The Aav dev blg

Skylight shadow and stuff.

2010-11-17T23:40:00.005+01:00

Been working on the ambient/sky shadowing. Since the sky shadowing is block based, I had to blur it to avoid artefacts (currently a simple averaging filter). It is quite fuzzy, but better than anticipated. Also by adding another filter tap directly above a block, this provided a nice and simple way to simulate light "bleeding" into columns of blocks that lie in shadow, so the shadows are softened in the downward direction (provided that they neighbor some bright ones). I think I'm approaching a look that I like... still lots of tweaking remains.

For OpenGL 3 capable cards, I added support for EXT_texture_arrays. This helps to solve the texture atlas issue, so now there is full mipmapping and anisotropic filtering in there with zero tiling problems. Just wish it was available on older hw too.

1) Using a favorite 32x32 mid-res texture pack (John Smith Textures v4), this shot shows some light patterns on the floor projected by the ceiling window. This is before the blurring was added, so if you walked up close you'd be annoyed by the vertex interpolation.

2) Same set of textures, and still point filtered in this one.

3) My coplayers modified the train station while I was coding, as this new TCP dump shows, ithas even more corners, ledges and interesting light patterns to test with now. This also shows the skylight bleeding in from the cross shaped "window", and some of the new 128 x 128 texture set. Torches are missing, that's why it's quite dark.

Next up either torch lighting or some player controls. I want to jump around in there, and not have to use the official client to connect me anymore.

Eventually I will port over my sky system from the old game. That'll be quite dramatic.

MC Hammer

2010-11-12T09:18:00.009+01:00

Well, in my limited spare time I found a new obsession. Again of questionable use... but I'll be dumping some progress here. Eventually this will become MC Hammer, an alternate Minecraft client.

First steps. Ran Minecraft and dumped the TCP stream via Wireshark. Thanks to #mcc on irc.esper.net and this excellent wiki documenting the protocol, I managed to parse some wireframe geometry out of it!

Some time later. I have texturing working etc, but it's Minecraft-style so not very pretty. I focused on working out the protocol and now render all world geometry. Next up, implementing my ambient occlusion scheme. Here are some first results, showing AO and some basic ambient shadow. The latter is done per block, and you can clearly see the squares. It's going to be blurred and interpolated.
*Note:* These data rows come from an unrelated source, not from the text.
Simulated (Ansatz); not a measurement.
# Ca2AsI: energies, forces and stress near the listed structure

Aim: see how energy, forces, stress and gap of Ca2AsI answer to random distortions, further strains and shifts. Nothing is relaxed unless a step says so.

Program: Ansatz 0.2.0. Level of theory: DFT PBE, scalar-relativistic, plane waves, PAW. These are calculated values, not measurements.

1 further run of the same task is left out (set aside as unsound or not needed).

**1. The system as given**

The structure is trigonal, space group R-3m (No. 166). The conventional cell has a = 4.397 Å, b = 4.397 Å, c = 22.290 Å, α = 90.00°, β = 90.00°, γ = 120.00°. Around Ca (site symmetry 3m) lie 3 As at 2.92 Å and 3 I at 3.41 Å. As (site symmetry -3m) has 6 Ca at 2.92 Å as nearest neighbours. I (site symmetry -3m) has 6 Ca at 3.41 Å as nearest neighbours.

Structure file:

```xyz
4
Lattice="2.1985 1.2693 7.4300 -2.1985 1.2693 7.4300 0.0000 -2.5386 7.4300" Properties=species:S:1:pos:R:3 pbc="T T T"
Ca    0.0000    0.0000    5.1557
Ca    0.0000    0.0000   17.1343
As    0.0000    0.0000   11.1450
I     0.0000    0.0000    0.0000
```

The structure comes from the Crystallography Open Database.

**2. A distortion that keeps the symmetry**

Ambient shadow is filtered and interpolated... starting to look nice now I think. A little bland though. I need a good texture set.

Fixed cost gaussian blur (or: what no-one else will tell you)

2009-06-21T00:11:00.004+02:00

Well the title's a bit of an exaggeration. But this piece of code is used in ColorLab for calculating the gaussian blur kernel. You get an almost arbitrary blur strength (sigma) for an almost fixed cost (in fact it's faster the stronger the blur). It does this by approximating a little:

- Assumes you first scale down the image using a box filter N times (the algorithm gives you the N).
- You then run the shader pass, using M bilinear texture samples. Most of those samples actually pick up two pixels, for a near 2x speedup.

I haven't actually seen correct calculations of the bilinear sample points online so I worked it out myself. Turned out to be trivial, I wonder why I couldn't find it.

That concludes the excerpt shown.